"What is your plan?" one demonstrator asked while interrupting a speech by Ellison. "Are you going to take a stand?"
Water protectors fighting to stop Enbridge's Line 3 tar sands pipeline expansion interrupted a Thursday evening speech by Minnesota Attorney General Keith Ellison to challenge the Democrat's silence on the multi-billion-dollar project, which violates Anishinaabe treaty rights while endangering local ecosystems, Indigenous communities, and the global climate.
"What will you do about the frivolous charges brought against over 800 people drawing attention to Line 3's climate impacts and civil rights violations?"
"In 2015 at an anti-tar sands rally, you promised to stand with the First Nations brothers and sisters--that's a quote--and defend Mother Earth," one protester shouted out as he was removed from the St. Paul auditorium hosting a ceremony for the new dean of the Mitchell Hamline School of Law. "And yet you've been silent on Line 3... What is your plan? Are you going to take a stand?"
Another water protector asked, "What will you do about the frivolous charges brought against over 800 people drawing attention to Line 3's climate impacts and civil rights violations?"

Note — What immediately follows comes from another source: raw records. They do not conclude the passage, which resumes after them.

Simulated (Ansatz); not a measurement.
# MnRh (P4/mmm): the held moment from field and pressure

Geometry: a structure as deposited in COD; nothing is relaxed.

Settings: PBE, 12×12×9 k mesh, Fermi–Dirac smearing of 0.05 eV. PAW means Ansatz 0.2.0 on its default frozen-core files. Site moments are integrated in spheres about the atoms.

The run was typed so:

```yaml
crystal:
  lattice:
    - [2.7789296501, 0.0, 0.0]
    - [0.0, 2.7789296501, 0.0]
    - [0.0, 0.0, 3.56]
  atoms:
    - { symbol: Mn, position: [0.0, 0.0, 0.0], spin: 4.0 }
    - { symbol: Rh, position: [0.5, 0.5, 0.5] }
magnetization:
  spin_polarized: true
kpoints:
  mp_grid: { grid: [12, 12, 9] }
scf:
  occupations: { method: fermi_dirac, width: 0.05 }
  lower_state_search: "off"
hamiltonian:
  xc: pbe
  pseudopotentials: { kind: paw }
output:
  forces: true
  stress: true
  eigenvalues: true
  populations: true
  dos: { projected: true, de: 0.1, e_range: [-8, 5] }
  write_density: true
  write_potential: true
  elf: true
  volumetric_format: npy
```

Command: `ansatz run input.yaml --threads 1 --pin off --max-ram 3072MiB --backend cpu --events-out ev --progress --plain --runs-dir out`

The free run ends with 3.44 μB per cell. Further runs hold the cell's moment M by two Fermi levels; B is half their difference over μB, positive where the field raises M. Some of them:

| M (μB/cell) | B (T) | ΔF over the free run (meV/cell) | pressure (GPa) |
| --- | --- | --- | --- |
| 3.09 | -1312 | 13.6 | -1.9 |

Ellison, who was the keynote speaker, admonished the demonstrators but agreed to meet with them after the event.
In a video of a post-event exchange published by BLCK Press, Jaike Spotted-Wolf, a leader in the frontline Line 3 resistance group Camp Migizi, told Ellison that "two out of three tribes didn't approve" the pipeline, "and you guys went against treaty law, which is sovereign... you went above the treaty to approve that pipeline. And protesters have been violently arrested all summer long. What are your thoughts on that, as people are being sex-trafficked all along that pipeline?"
Camp Migizi founder Taysha Martineau showed Ellison a photo of their three daughters and asked, "Which one are the Enbridge workers going to target? Which one is going to be raped before the age of 15, which one is going to go missing, which one is going to get murdered, and which one are they going to attempt to sex traffic?"
As Ellison stood in sullen silence, Martineau continued: "This is an honest conversation that Indigenous women wake up every single day terrified about... The [Missing and Murdered Indigenous Women] issue is always going to be there."
"I'm supposed to be able to trust you," they told Ellison, who replied, "I didn't ask you to trust me."
"I've said I don't like Line 3," Ellison said. "If I had any authority to do anything about Line 3, I would."
The attorney general assured the protesters that he would look into sex trafficking and other abuses perpetrated by Line 3 workers.
In 2015, then-Congressman Ellison (D-Minn.) held up a sign reading "I Will Act on Climate" at a Tar Sands Resistance March in St. Paul, and declared, "We've got to stand together; we've got to say no to... fossil fuels; we've got to defend Mother Earth."
However, according to anti-Line 3 campaigners, Ellison has not taken a public stance on the project since being elected attorney general.
The administration of President Joe Biden--who earlier this month called the climate emergency a "code red" crisis--was accused in June of a "horrible and unconscionable betrayal" of his climate promises after filing a legal brief backing the federal government's 2020 approval of the Line 3 project under former President Donald Trump.
Earlier this week, after Democratic Minnesota Gov. Tim Walz kicked off Minnesota Climate Week by vowing to "recommit to combating climate change," Rep. Ilhan Omar (D-Minn.) tweeted, "Let's #StopLine3."
The Indigenous-led frontline group Honor the Earth denounced Walz for what they called his meaningless climate proclamation while imploring the governor to "take real action."